Fine Gael has officially launched its campaign for a Yes vote in the forthcoming referendum on divorce. The referendum will take place on Friday, 24th May – the same day as the Local and European Elections.
Fine Gael’s central campaign message is an appeal to voters to help reduce the emotional and financial distress experienced by couples who currently have to prove to a court that they have been separated for four out of the previous five years before they can apply for a divorce. The long separation period requirement means couples, often apply for a judicial separation or enter a separation agreement, to regularise their affairs before divorcing – doubling their legal costs.

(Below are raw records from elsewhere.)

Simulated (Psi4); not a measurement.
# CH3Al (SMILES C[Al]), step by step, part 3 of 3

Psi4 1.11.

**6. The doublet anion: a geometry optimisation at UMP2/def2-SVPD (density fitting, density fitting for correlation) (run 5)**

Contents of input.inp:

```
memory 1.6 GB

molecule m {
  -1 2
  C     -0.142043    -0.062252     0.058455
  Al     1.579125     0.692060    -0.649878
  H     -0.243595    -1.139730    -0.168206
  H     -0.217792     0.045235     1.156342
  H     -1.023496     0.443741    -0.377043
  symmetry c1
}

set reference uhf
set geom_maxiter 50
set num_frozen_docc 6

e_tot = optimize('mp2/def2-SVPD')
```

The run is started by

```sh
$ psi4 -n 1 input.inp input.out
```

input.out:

The campaign was launched by the Director of Elections for the Referendum, Minister Josepha Madigan TD, and the Minister for Justice and Equality, Charlie Flanagan TD, along with Lisa Hughes, a person who has experienced judicial separation and divorce.
Giving his backing to a Yes vote, North Cork Fine Gael Councillor John Paul O’Shea said the current requirement for couples to be separated for four out of the last five years adds considerably to the emotional and financial pain and stress on those involved. “Four years is too long to live in legal and day-to-day limbo if your marriage has broken down irretrievably. That is why I’m urging people to vote Yes on Friday, 24th May,” Cllr. O’Shea said.
Minister Madigan, who as a backbencher introduced a private members’ bill seeking a referendum to reduce the separation period, said: “The current four-year wait period before someone can even apply for a divorce exacts an enormous toll on many people who are left unable to move on with their lives.
“They are often caught in a long-drawn out court process that only serves to increase acrimony in the long run. Family relationships become further strained, often beyond repair. This surely cannot be acceptable in modern Ireland. The law today traps couples in irretrievable failed relationships. Rather than supporting families, the current lengthy separation period requirement can damage them.”
The Minister for Justice and Equality, Charlie Flanagan TD, who is responsible for the legislation, said: “Ireland has a very low divorce rate by international standards and that is very positive news. However, sadly in every part of Ireland, people’s marriages do break down irreparably and we want to help couples who find themselves in this sad situation.
“Our proposal involves retaining important constitutional protections: only a court may grant a divorce and the judge must be satisfied there is no reasonable prospect of reconciliation and proper provision has been made for children and dependents.”
The referendum will also ask people to agree to amend the constitutional provision governing the recognition of foreign divorces. The current provision dates from 1937 – at a time when divorce was illegal under the Constitution.
The proposal seeks to streamline the proposal so that the Oireachtas can regulate this area of law and address inconsistencies in the law. The Law Reform Commission will conduct an expert analysis of these issues in its next programme of law reform and legislation will follow, if the referendum is passed.